So in this talented field, who actually reigns supreme? Who will turn in the strongest 2018 campaign? Let’s first eliminate a few good, but not great candidates: Miguel Sano, Mike Moustakas, and Joey Gallo, who combined for 107 home runs and had absurd slugging averages of .507/.521/.537 respectively, are defensive liabilities. Sano and Gallo strike out more than anyone else at the position, and Moustakas has abysmally low walk rates. Tommy La Stella posted impressive numbers last year, but had less than a quarter of the at bats that each of the other players on this list had. Alex Bregman is a talented and young newcomer, but so far hasn’t shown the offensive firepower or defensive prowess as some of the more established names. Bryant gets on base more than anybody and walks the most frequently, Ramirez has the highest batting average and strikes out the least, Arenado has the highest slugging percentage but Gallo the best ISO and home run totals.

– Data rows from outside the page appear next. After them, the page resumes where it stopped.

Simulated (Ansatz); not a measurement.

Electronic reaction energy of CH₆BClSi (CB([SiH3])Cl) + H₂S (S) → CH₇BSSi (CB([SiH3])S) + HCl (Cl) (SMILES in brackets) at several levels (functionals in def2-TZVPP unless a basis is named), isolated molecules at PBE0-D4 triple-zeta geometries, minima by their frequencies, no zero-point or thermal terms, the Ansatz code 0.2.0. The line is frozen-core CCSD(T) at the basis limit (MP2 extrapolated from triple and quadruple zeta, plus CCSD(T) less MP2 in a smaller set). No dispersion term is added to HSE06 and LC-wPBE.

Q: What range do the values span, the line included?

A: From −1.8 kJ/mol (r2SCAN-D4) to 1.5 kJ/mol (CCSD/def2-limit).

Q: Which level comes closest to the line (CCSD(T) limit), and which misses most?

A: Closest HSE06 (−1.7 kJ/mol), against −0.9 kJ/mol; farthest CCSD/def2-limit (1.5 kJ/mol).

In descending order, here is my list of the top five third basemen in baseball.
5. Justin Turner, Los Angeles Dodgers
In the Orioles and Mets organizations from 2009–2013, Turner hit .260/.323/.361 and eight home runs — not terrible, but essentially replacement level. From 2014 to 2017, he hit .303/.378/.502 and 71 home runs, consistently generating 3–5.5 wins above replacement. Last year was by far his best, as he clubbed 21 home runs and hit .322/.415/.530. His Weighted Runs Created Plus (wRC+) of 151 was top among third basemen and 7th in MLB, on the heels of Joey Votto, Jose Altuve, Giancarlo Stanton, and Freddie Freeman. He has been an on-base machine since coming to Los Angeles, and his weighted On-Base Average (wOBA) of .400 last year tied with Freeman for eighth in the majors, across positions. Turner is also at or slightly above average defensively, so he doesn’t lose points there. He does lose some points for inconsistency: much of his production came in the first half of the year in which he hit .377, before cooling off and hitting .266 the rest of the way. He’ll likely look more like his second-half self in 2018, but we can expect him to keep getting on base and to provide consistent production for a team that has developed into a perennial contender.
4. Nolan Arenado, Colorado Rockies
Arenado has been one of my favorite players in the game for years. I wish I had a dollar for every time I’ve seen a play of his like the one below. Even though he’s not yet twenty-seven, Arenado has performed consistently at a high level for years, going all the way back to 2013. In that time he has played the second-most games (720) and hit more home runs (148) than anyone else at the position. His 37 home runs last year trailed only Moustakas and Gallo, and his .309/.373/.586 was ranked 3rd/5th/1st at the position. (One note here: Arenado’s stats should be viewed with a grain of salt because he plays in Denver, where the thin air helps balls fly faster and farther. His wRC+, which measures runs created but neutralizes park effects, puts him at 4th among third basemen last year.) Last year he led third basemen with 20 Defensive Runs Saved (DRS) and was ranked 2nd in Ultimate Zone Rating (UZR) and Defensive Runs Above Average (DEF) — even while playing in hitter-friendly Coors Field. His player-friendly 2-year, $29.5M contract is second on the Rockies’ payroll in Average Annual Value (AAV), and he is arbitration-eligible next year. Arenado will likely have a productive summer as he seeks to boost his earnings next year.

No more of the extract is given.